I agree POW is a good way to distribute coins. I think funding the answering of valuable questions is another good way to distribute coins. Selling coins in exchange for food to feed developers of the blockchain is another good way to distribute.
Besides creating coins, we also need to destroy some value to maintain consensus. If we don't destroy value, then a Sybil attack could be used to exclude some transactions from the history.
The consensus used in Flying Fox is a cheaper way to secure consensus than proof of work, but you have to understand channels, which allow off-chain transactions, to understand why. Putting your money into a channel reduces network liquidity, which destroys value. The value that gets destroyed for maintaining channels can simultaneously be used to secure blockchain consensus, so we don't have to destroy value twice. We can kill 2 birds with 1 stone.
If truthcoin is going to scale, eventually you have to put it into channels. Your current blockchain consensus cost estimates make POW look cheap because you aren't including the cost of the channels. The fiat banking system needs actors who behave like channels. When you spend money internationally, you are usually giving money to someone who professionally owns piles of money around the world, and earns a profit from moving value for customers. Moving small payments off-chain is how payment networks scale.

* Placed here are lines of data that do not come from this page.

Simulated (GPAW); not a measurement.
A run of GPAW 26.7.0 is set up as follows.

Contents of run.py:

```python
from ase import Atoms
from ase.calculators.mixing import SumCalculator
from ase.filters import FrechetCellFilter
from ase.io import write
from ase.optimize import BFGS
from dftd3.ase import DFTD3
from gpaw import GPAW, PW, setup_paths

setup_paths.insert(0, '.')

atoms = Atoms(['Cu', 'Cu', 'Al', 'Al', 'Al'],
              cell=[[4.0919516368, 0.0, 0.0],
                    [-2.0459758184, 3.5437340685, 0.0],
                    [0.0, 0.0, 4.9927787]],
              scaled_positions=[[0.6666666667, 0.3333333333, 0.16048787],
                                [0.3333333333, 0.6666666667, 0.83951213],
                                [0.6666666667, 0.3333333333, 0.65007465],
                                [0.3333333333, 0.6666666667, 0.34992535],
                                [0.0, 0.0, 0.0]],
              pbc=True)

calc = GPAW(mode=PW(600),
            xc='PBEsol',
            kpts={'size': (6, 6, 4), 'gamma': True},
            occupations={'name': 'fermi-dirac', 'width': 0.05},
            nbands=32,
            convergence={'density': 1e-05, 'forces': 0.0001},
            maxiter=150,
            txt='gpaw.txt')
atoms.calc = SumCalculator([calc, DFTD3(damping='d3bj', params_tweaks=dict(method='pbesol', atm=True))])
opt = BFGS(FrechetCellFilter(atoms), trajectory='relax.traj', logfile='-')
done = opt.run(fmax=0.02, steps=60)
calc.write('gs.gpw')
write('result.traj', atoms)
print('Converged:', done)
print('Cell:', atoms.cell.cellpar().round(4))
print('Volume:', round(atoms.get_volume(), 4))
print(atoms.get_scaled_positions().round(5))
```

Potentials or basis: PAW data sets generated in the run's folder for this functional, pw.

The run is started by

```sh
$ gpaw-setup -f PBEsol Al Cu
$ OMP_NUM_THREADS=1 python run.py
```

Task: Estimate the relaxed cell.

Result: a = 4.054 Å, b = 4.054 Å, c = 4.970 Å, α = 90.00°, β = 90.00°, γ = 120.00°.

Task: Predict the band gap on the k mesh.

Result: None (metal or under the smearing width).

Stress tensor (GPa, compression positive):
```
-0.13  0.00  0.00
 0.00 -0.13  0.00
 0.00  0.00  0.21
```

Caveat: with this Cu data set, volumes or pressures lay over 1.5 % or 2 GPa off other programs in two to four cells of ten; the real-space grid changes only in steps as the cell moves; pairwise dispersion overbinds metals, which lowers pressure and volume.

==Why proof of stake is more expensive than pow==
Usually, taking part in the consensus process for proof of stake means putting up a bond. The bond-holders work together to make the next block. A person with 10% of bonds has 10% control over what the next block will look like.
This is expensive because the money that is in bonds cannot be used for anything else. Value is destroyed based on the interest rate.
==Why delegated proof of stake is more expensive than pow==
When you vote for someone based on how much money you have, your money is still spendable. So money isn't destroyed base on the interest rate like in POS, but look at presidential elections to see how much money can be wasted on advertising candidates. The candidates don't have to have any investment in the blockchain to hold their position. Candidates can pay for votes. Attackers can pay candidates to attack.
Channels transactions have some major limitation in comparison to normal transactions.
1) There is a finite amount of money in each channel. spending money in the channel changes what percentage of the money each of the 2 participants controls. The money on the customer's side of the channel is very liquid, he can spend it almost anywhere. The money on the validator's side can only spend to one person. It is nearly unusable, so value is destroyed based on the interest rate.
2) If your partner disappears, you have to wait a delay until you can get the money out.
3) If your partner closes the channel at the wrong point in history, then you have delay amount of time to provide counter-evidence and stop your money getting stolen. If there isn't enough space in any of the blocks for you to provide your evidence, then you lose.
Usually, one of the channel participants is very rich and very well connected. He is hired for his ability to cheaply move your money to many places. He is also hired to give you extra liquidity in your channel so that you can receive payments. This person has their node running 24/7 to process payments.
The other channel participants is not well connected. He only logs on occasionally to spend money.
==Something cheaper than pow==
If we combine the channel relationship with the delegation vote, then we can be sure that the validator is well invested in the system.
The only way to receive a lot of votes is by providing lots of liquidity.
So for this POS, instead of making bonds, you make a channel. For each channel, one of the pair of participants is the validator. If the channel has twice as much money, then the validator participants has twice as much control over adding blocks to the blockchain.
This is similar to DPOS in that you can still spend your money. So, like DPOS, we aren't wasting very much value due to interest rate.
It is dis-similar from DPOS in that if you vote for someone, and they don't give you any liquidity in the channel, then you can't receive payments. So the candidate would have to pay more in order to buy votes in Flying Fox compared with DPOS.
There will be a market rate for the balance between liquidity and validating power. For example, say the rate is 1/6
If I as a customer wanted to put 1000 coins into a channel with a liquidity provider, then the liquidity provider would be willing to put 5000 coins on the other side of the channel, and neither of us pays the other.
If I needed the ability to receive more than 5000 coins, then I would have to pay the liquidity provider to provide a bigger limit.
If I didn't need to receive money, and was only planning on spending, then I would set the limit to 0, and they would pay me for giving them more validating power.
So long as the validators own more than X of the coins, then the market rate between liquidity and validating power should stay below 1/X.